Pods cannot communicate with each other

9/10/2019

I have two jobs that will run only once. One is called Master and one is called Slave. As the name implies a Master pod needs some info from the slave then queries some API online. A simple scheme on how the communicate can be done like this:

Slave --- port 6666 ---> Master ---- port 8888 ---> internet:www.example.com

To achieve this I created 5 yaml file:

  1. A job-master.yaml for creating a Master pod:
apiVersion: batch/v1
kind: Job
metadata:
  name: master-job
  labels:
    app: master-job
    role: master-job
spec:
  template:
    metadata:
      name: master
    spec:
      containers:
      - name: master
        image: registry.gitlab.com/example
        command: ["python", "run.py", "-wait"]
        ports:
        - containerPort: 6666

      imagePullSecrets:
      - name: regcred
      restartPolicy: Never
  1. A service (ClusterIP) that allows the Slave to send info to the Master node on port 6666:
apiVersion: v1
kind: Service
metadata:
  name: master-service
  labels:
    app: master-job
    role: master-job
spec:
  selector:
    app: master-job
    role: master-job
  ports:
    - protocol: TCP
      port: 6666
      targetPort: 6666
  1. A service(NodePort) that will allow the master to fetch info online:
apiVersion: v1
kind: Service
metadata:
  name: master-np-service
spec:
  type: NodePort
  selector:
    app: master-job
  ports:
    - protocol: TCP
      port: 8888
      targetPort: 8888
      nodePort: 31000
  1. A job for the Slave pod:
apiVersion: batch/v1
kind: Job
metadata:
  name: slave-job
  labels:
    app: slave-job
spec:
  template:
    metadata:
      name: slave
    spec:
      containers:
      - name: slave
        image: registry.gitlab.com/example2
        ports:
        - containerPort: 6666
        #command: ["python", "run.py", "master-service.default.svc.cluster.local"]
        #command: ["python", "run.py", "10.106.146.155"]
        command: ["python", "run.py", "master-service"]
      imagePullSecrets:
      - name: regcred
      restartPolicy: Never
  1. And a service (ClusterIP) that allows the Slave pod to send the info to the Master pod:
apiVersion: v1
kind: Service
metadata:
  name: slave-service
spec:
  selector:
    app: slave-job
  ports:
    - protocol: TCP
      port: 6666
      targetPort: 6666

But no matter what I do (as it can be seen in the job_slave.yaml file in the commented lines) they cannot communicate with each other except when I put the IP of the Master node in the command section of the Slave. Also the Master node cannot communicate with the outside world (even though I created a configMap with upstreamNameservers: | ["8.8.8.8"] Everything is running in a minikube environment. But I cannot pinpoint what my problem is. Any help is appreciated.

-- Andi Domi
docker
kubernetes
minikube

2 Answers

9/10/2019

Your Job spec has two parts: a description of the Job itself, and a description of the Pods it creates. (Using a Job here is a little odd and I'd probably pick a Deployment instead, but the same applies here.) Where the Service object has a selector: that matches the labels: of the Pods.

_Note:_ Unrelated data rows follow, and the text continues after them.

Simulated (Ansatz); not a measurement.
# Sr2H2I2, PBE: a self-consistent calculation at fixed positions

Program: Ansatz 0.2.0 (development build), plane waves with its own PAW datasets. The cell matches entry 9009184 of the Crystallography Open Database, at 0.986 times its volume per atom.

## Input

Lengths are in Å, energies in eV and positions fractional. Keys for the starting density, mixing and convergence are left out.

In the YAML files you show the Jobs have correct labels but the generated Pods don't. You need to add (potentially duplicate) labels to the pod spec part:

apiVersion: batch/v1
kind: Job
metadata:
  name: master-job
  labels: {...}
spec:
  template:
    metadata:
      # name: will get ignored here
      labels:
        app: master-job
        role: master-job

You should be able to verify with kubectl describe service master-service. At the end of its output will be a line that says Endpoints:. If the Service selector and the Pod labels don't match this will say <none>; if they do match you will see the Pod IP addresses.

(You don't need a NodePort service unless you need to accept requests from outside the cluster; it could be the same as the service you use to accept requests from within the cluster. You don't need to include objects' types in their names. Nothing you've shown has any obvious relevance to communication out of the cluster.)

-- David Maze
Source: StackOverflow

9/10/2019

Try with headless service:

apiVersion: v1
kind: Service
metadata:
  name: master-service
  labels:
    app: master-job
    role: master-job
spec:
  type: ClusterIP
  clusterIP: None
  selector:
    app: master-job
    role: master-job
  ports:
    - protocol: TCP
      port: 6666
      targetPort: 6666

and use command: ["python", "run.py", "master-service"] in your job_slave.yaml

Make sure your master job is listening on port 6666 inside your container.

-- FL3SH
Source: StackOverflow